Tuesday, July 15, 2014

The suddenly shrinking fringe

The world of Boston theatre just got a little smaller.

For word has reached us that the venerable Factory Theatre, a long-time tenant in the rear basement of the famous "Piano Factory" at 791 Tremont, will close its doors as of October 31.  A widely circulated letter from Greg Jutkiewicz, who has been handling the space since 2007, states that the building's management has decided to push the theatre out to make room for "amenities like a fitness center, gated parking lot, and a concierge."  Ah yes - just what the South End needs: a gym and a concierge!  After all they're so rare in these parts . . .

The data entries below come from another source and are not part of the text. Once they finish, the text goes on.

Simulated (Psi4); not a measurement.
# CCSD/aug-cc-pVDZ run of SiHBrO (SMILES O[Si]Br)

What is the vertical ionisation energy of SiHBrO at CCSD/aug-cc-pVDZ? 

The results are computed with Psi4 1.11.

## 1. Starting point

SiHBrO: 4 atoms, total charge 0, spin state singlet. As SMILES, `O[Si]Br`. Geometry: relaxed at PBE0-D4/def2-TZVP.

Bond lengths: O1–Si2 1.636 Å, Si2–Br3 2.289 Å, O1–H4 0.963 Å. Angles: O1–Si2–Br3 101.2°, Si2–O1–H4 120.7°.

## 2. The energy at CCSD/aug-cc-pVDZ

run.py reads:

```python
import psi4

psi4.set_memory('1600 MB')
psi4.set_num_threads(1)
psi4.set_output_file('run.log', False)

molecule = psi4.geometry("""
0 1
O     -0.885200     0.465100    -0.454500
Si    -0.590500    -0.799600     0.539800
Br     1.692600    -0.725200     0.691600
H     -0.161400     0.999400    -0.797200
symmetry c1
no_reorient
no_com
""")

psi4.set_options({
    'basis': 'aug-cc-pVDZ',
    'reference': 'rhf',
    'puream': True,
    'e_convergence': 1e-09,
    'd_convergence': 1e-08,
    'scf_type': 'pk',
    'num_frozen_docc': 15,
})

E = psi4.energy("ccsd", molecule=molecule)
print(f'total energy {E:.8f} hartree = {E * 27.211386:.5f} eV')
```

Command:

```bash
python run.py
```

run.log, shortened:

Oh, well. Gentrification is an old story, but every time it's told, it seems to have fresh teeth, doesn't it. The loss of the Factory will hit Boston's fringe hard, of course, as the space, though spartan, was in a prime location - close to the T, and only a stone's throw from the South End's lively restaurant and bar scene.  So it's no surprise that almost every smart new theatre company with big dreams (but a smaller bank account) at some point played its famously rough-hewn "stage." Beau Jest Moving Theatre, Whistler in the Dark, and Mill 6 Collaborative all were resident companies at some point or other - and the T Plays and Tales from Ovid both debuted there. The Factory currently hosts Heart & Dagger, Happy Medium, Fresh Ink, and many other companies - all of whom are scrambling for new homes for the shows they had expected to stage there this winter and beyond.

The good news - and there is a bit of it - is that the fringe is already trying to respond, and they're a much more supportive, idealistic, and connected crowd than the mid-sized and large company scenes.  Dawn Simmons at the BCA is reportedly launching a "Factory Theatre Orphans" initiative, and the folks at ArtsBoston are said to be reaching out to alternative spaces. A few people are even mulling bringing this to the attention of the Mayor's office - after all, hizzonah has often said how important the arts are to the city - maybe there's a little political muscle that can be put behind that promise. Who knows? Sometimes a crisis can pull a community together - and that could be the silver lining to this latest blow to the fringe.

Of course there is one thing about the Factory that will be hard to replace  - the space's sheer grittiness. Its unvarnished bricks and cold concrete floor were like nothing else in Boston - so basic you couldn't even pretend they were "funky" or "shabby chic." They were just real - a painted flat didn't stand a chance at the Factory - which made the space ideal for Beckett (a memorable Krapp's Last Tape just played there), Caryl Churchill, and other playwrights with a raw or probing edge.

So the Factory will be missed by many beyond the local acting community - yours truly included. Even though I'm confident the fringe will weather this latest blow, I'll miss that brutish, blunt old space. Yes, I know there's no nostalgia like nostalgie de la bout - but then again, did anyone ever wax nostalgic for a stairmaster and a concierge? Somehow I don't think so. Wherever the migrant birds of the fringe next settle - and don't worry, we'll be tracking their movements on the Hub Review - let's hope they don't forget the lessons they learned on the Factory's rough proscenium.